On big-endian platforms, it is not possible to ensure portability unless the word size is 8 bits. Thus, for full portability when compressed data is exchanged between different platforms, we suggest using 8-bit words.

Testing

The zfp unit tests have been designed only for the default 64-bit word size. Thus, most tests will fail if a smaller word size is used. We plan to address this shortcoming in the near future.

Rounding Mode

In zfp’s lossy compression modes, quantization is usually employed to discard some number of least significant bits of transform coefficients. By default, such bits are simply replaced with zeros, which is analogous to truncation, or rounding towards zero. (Because zfp represents coefficients in negabinary, or base minus two, the actual effect of such truncation is more complicated.) The net effect is that compression errors are usually biased in one direction or another, and this bias further depends on a value’s location within a block (see FAQ #30). To mitigate this bias, other rounding modes can be selected at compile time via ZFP_ROUNDING_MODE.

Supported Rounding Modes

As of zfp 1.0.0, the following three rounding modes are available:

ZFP_ROUND_NEVER

This is the default rounding mode, which simply zeros trailing bits analogous to truncation, as described above.

ZFP_ROUND_FIRST

This mode applies rounding during compression by first offsetting values by an amount proportional to the quantization step before truncation, causing errors to cancel on average. This rounding mode is essentially a form of mid-tread quantization.

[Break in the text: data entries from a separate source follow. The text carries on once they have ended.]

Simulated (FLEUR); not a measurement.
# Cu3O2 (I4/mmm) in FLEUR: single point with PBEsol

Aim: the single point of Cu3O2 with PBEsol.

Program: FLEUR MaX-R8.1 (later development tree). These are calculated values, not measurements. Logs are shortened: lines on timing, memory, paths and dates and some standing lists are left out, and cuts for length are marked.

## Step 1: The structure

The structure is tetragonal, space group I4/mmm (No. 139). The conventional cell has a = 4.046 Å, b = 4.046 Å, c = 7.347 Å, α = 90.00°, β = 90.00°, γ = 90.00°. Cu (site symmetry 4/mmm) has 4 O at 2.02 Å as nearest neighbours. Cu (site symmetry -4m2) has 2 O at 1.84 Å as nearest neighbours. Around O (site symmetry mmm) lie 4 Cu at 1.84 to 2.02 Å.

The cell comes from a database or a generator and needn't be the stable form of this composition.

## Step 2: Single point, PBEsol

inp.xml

Although this is the preferred rounding mode as far as error bias cancellation is concerned, it relies on knowing in advance the precision of each coefficient and is available only in fixed-precision and -accuracy compression modes.

Note

ZFP_ROUND_FIRST impacts the both the bits stored in the compressed stream and the decompressed values.

ZFP_ROUND_LAST

This mode applies rounding during decompression by offsetting decoded values by an amount proportional to the quantization step. This rounding mode is essentially a form of mid-riser quantization.

This rounding mode is available in all compression modes but tends to be less effective at reducing error bias than ZFP_ROUND_FIRST, though more effective than ZFP_ROUND_NEVER.

Note

As ZFP_ROUND_LAST is applied only during decompression, it has no impact on the compressed stream. Only the values returned from decompression are affected.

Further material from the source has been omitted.